Of Cats and Cafés
October 29, 2015
One of the most famous cats in popular visual culture is the sinuous yet fierce feline from Théophile-Alexandre Steinlen’s 1896 poster advertising a tour of cabaret entertainers from the Chat Noir in Paris. Easily available today on posters, magnets, and t-shirts, Steinlen’s cat has a colorful history and legacy. The Chat Noir was a café in Montmartre, founded in 1881 by Rodolphe Salis and closed in 1897 when the proprietor died. It was the hangout of radical modern artists and writers, including Henri de Toulouse-Lautrec, Adolphe Willette, Caran d’Ache, André Gill, Paul Verlaine, and Aristide Bruant. Many of the most significant graphic artists of the late 19th century were regulars, and, like Steinlen, they put their talents to work promoting and decorating their favorite haunt. The group that gathered there even named one of their journals Le Chat Noir, and Steinlen was publishing clever, wordless cat cartoons in the magazine by the 1880s.

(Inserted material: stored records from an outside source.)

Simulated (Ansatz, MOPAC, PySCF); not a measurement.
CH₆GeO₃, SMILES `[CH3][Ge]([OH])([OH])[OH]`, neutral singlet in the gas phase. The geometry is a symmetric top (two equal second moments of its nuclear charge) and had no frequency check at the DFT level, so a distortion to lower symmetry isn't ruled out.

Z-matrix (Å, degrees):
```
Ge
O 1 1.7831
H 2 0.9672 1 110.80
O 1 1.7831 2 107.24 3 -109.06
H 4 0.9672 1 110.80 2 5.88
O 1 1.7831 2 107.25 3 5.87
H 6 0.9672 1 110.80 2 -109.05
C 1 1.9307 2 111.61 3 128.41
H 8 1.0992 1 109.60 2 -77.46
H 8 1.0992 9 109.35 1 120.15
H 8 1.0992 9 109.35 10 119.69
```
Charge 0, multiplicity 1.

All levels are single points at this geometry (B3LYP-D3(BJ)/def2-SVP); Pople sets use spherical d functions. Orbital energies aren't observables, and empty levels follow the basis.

As these artists became internationally famous, so did the café, which was described in Harper’s Monthly in 1889 as “the most famous and curious café of Montmartre.” (The Chat Noir was so celebrated that there were discussions about recreating the café, in its entirety, at the 1893 World’s Fair in Chicago!) Like many visiting artists, the American painter Robert Henri made a pilgrimage to the Chat Noir when he was studying in Paris in 1891, describing it in his diary as “artistic, extremely so.” In 1898 Steinlen published a book of his cat cartoons called Des Chats: Images sans Paroles, which features page after page of his signature cat cartoons.
The Delaware Art Museum has a copy of the original edition in our library, and the MFA Boston has scanned theirs and put it online so you can flip through and enjoy cats being harassed by children, getting tangled in yarn, and falling into fish bowls. It isn’t YouTube, but it was a significant step toward cartoon animation in the late 19th century. By this point in the 1890s, Steinlen, Toulouse-Lautrec, and other French illustrators were having a huge impact on graphic art in the United States. Artists produced posters, advertisements, book covers, and illustrations with broad areas of flat color and surface pattern. These “poster-style” illustrations drew inspiration from Japanese woodblock prints and the graphic artists of Paris.
Certainly John Sloan and Edward Penfield, early adopters of the poster style in America, were looking at French illustration. Elegant cats occupy several illustrations by Penfield in the Museum’s collection. A particular calico appears so often that he or she must have been a pet. In his advertising poster for an 1897 calendar of posters—yes, the “poster craze” really was a thing—this charming kitty watches a beret-clad artist get to work on what will presumably become yet another artistic poster.
In Sloan’s work, cats are more likely to appear in drawings and paintings. He immortalized the cats at his favorite Philadelphia hangout, Green’s Hotel at 8th and Chestnut Streets, in his 1900 painting Green’s Cats. The black cat creates an elegant, Art Nouveau S-curve against the rectilinear tiles. With its play of line and pattern and monochrome palette, the painting is unusually decorative and resembles the artist’s graphic work of the 1890s more than his later city paintings. Sloan deeply admired Steinlen, so the French illustrator’s work may have provided direct inspiration for this subject.